Are you satisfied with your record deal with Soundmass and the support the band receives from them?
We have a very good deal with Soundmass and Adam goes beyond the call of duty to help us, especially me! So, yes, I am very happy! In many ways, I have the same passion for Soundmass that I have for my own band. I would like there to be a strong Christian label that has artistic integrity while still being committed to mission, which I think encapsulates Soundmass very well. Australia has produced some good Christian metal bands over the years but there has often been no, or minimal, label support, so you had to deal with the tyranny of distance when it comes to labels overseas. We’ve seen a couple of attempts at labels but, as good as they were, they were run by people that were in bands themselves. In the case of Soundmass, it is Adam’s total focus, not his side project, so I feel that we are working with someone that is as focused on being good at what they do as we as a band are. With Soundmass, I feel like I can focus on being an artist and not have to worry about the business end of things, so I hope we can keep this relationship going. If not, well… I know where Soundmass lives!

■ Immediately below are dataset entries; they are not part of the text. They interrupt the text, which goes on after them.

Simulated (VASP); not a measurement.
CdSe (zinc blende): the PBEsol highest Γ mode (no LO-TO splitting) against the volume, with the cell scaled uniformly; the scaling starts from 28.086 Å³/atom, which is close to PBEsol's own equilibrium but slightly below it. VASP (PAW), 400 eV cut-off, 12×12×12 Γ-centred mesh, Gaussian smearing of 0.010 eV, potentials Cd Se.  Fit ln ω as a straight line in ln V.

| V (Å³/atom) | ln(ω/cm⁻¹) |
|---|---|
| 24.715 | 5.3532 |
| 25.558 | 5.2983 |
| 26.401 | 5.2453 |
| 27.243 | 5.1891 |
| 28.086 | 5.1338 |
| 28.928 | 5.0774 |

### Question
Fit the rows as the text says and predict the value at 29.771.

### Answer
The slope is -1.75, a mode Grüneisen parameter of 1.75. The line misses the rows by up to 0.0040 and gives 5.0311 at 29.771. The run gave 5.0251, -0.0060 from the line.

What three goals do you have for Synnove over the next year?
Well, I actually have four goals. Firstly, I would like to improve our live performance and make it more of an artistic expression than it currently is. On a recording, Pro Tools covers a multitude of sins, but live you are naked and on your own. So I want to keep improving our performance and make a Synnove live experience on par with the experience of listening to the CD. To do this we are going to have to grow the team and find some people who are good at sound and lighting and I would definitely like to have a V-jay who can incorporate multimedia stuff. Secondly, I would like to start touring around Australia and promoting our album. Thirdly, I’d like to start writing again and expand on what we have done on this album as we have so much more to say and express with our music. Fourth, I would like to write some Synnove music that would fit the setting of the Mass and combine our music with the Eucharist to create an ancient, but alternative, experience of worship.
Do you have any last words for the readers of Heaven’s Metal?
Well, firstly I’d like to thank Doug Van Pelt for getting the old-school Heaven’s Metal out again. I grew so much from that magazine and it put me in touch with some great bands. I would also like to encourage readers to not illegally download music as it hurts the artists who make the music that you claim you love. Something that is also very important to me is that fans of Christian metal do not just live in a “Christian fish bowl”, but get out there and make friends with those non-Christians in “offensive and demonic” shirts. Build relationships with them and share your faith with them in gentle but engaging ways.